By Manoj Kumar and Karin Strohecker
NEW DELHI/LONDON (Reuters) – The World Bank raised its growth forecast for South Asia to 6.4% in 2024 from an earlier estimate of 6.0%, citing the strength of domestic demand in India and quicker recoveries in crisis-hit countries such as Sri Lanka and Pakistan.
India’s economic growth forecast for the current fiscal year, ending in March 2025, was revised to 7% year-on-year, up from April’s estimate of 6.6%, helped by a rebound in agricultural output and increased private consumption.
“You have an emerging class of consumers in India that’s driving the economy forward, you have recoveries from crises in Sri Lanka and in Pakistan, you also have a tourism-led recovery in Nepal and Bhutan,” Martin Raiser, World Bank Vice President for South Asia, told Reuters.

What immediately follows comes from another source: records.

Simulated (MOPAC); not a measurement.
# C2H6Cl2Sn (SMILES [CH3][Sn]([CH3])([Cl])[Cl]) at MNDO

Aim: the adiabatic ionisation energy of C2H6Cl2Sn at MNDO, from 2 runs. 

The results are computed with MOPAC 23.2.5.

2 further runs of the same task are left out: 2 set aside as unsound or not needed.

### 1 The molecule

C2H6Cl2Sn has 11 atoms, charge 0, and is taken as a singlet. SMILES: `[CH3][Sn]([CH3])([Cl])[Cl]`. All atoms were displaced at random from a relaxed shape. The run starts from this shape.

The upward revision confirms South Asia as the fastest growing emerging economy region monitored by the World Bank. The Washington-based lender projects South Asia will see robust 6.2% growth annually for the following two years.
Raiser said there was “significant upside potential” to growth with greater integration of South Asian countries into the global economy, but countries needed to stick with economic reform programmes to sustain momentum.
On Wednesday, India’s central bank maintained its GDP growth forecast at 7.2% for the current fiscal year and shifted its policy stance to neutral.
The World Bank projected Pakistan’s economy would grow by 2.8% in the current fiscal year, which started in July, an increase from the previous estimate of 2.3%, aided by a recovery in manufacturing and easing monetary policy.
Sri Lanka, which is clawing its way out of a sovereign debt default and its worst economic crisis in decades, saw the biggest upward revision, with growth expected to come in at 4.4% this year and 3.5% in 2025.
Nepal’s growth forecast was raised to 5.1% from 4.6% for the 2024/25 fiscal year beginning mid-July, and Bhutan’s to 7.2% from 5.7%.
But Bangladesh’s growth forecast was downgraded to 4.0% from 5.7% for the fiscal year 2024/25, spanning from July to June, reflecting a slowdown in garment exports amid recent social unrest.
The World Bank recommended the region should boost women’s labour force participation – currently the lowest globally at 32%. Raising employment among women to levels comparable to those among men could raise output by as much as one-half in the long term, the report said.
“Bringing more women into the labour force could add significantly to the production potential,” said Raiser.